After taking a spirituality in SL survey, Kean reflects on how she makes SL relationships work.
One thing I found that works very well is the 'no promises' frame. It would be so easy to cheat, run away, make another alt. But all that is not needed if you really set the ones you love free. It takes balance, honesty and huge buckets of empathy to make it work. And it takes refraining from scheduled meetings. 'No promises' has the good point that you won't get disappointed because there’s no promise to be broken, and when you meet up its just icing on the cake.
Another benefit is the presence. When you don't know when you will meet again, all you really have is the present moment. And to be present together is really the greatest gift...
I agree that this model of relationship seems to work well in SL. While I try to be on during a regular set of times and I coordinate with a few other close friends times to meet, I do have RL things that come up and I won't make it online. Moving to a "I'll see you when we are both on." seems to work well.
These virtual relationships remind me most of phone/email relationships. I have a number of people I've moved away from over the years that I keep in touch with via phone or email. While we may try to have regular conversations and times, what often happens is that RL intrudes and we end up calling "whenever we have time" or exchanging emails "whenever something happens."
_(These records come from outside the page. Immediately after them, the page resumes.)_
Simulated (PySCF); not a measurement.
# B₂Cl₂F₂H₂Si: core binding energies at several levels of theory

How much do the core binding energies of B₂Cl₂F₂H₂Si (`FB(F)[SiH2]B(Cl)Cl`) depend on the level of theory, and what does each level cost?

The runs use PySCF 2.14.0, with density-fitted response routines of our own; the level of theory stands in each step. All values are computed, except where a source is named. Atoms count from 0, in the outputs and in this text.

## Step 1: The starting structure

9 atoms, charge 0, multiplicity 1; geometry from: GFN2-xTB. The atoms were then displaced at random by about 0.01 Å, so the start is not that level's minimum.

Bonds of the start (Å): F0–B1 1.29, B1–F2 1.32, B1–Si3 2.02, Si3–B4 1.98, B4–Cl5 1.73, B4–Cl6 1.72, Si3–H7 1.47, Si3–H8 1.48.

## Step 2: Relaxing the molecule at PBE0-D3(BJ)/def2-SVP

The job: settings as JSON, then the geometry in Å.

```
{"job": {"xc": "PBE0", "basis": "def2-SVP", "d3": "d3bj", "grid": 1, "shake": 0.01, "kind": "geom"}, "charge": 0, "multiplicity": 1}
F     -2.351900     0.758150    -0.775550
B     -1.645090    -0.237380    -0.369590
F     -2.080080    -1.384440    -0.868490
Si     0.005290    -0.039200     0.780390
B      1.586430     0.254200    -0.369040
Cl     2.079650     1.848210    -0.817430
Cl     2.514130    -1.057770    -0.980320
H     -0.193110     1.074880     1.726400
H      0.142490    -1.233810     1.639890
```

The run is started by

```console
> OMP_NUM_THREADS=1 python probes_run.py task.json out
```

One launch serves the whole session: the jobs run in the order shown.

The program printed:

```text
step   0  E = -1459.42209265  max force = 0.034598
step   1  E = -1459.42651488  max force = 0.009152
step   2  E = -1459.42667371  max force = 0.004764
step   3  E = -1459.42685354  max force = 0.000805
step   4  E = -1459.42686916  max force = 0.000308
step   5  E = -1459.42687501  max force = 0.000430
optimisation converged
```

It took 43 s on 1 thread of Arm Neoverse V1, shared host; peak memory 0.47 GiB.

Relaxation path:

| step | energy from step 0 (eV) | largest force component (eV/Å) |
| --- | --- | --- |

What I need is a quick way to interject a message to friends in SL, the "I'm running late, but will still meet you at the restaurant" phone call that you do in RL, but that I find hard to do with SL meetings since I can't fire up the client "on the run".
1 comment:
That's definitely one place where I'd like interoperability; I'd love to have some way to IM friends in SL from a non-SL IM client (I use and recommend Pidgin, which knows many IM protocols).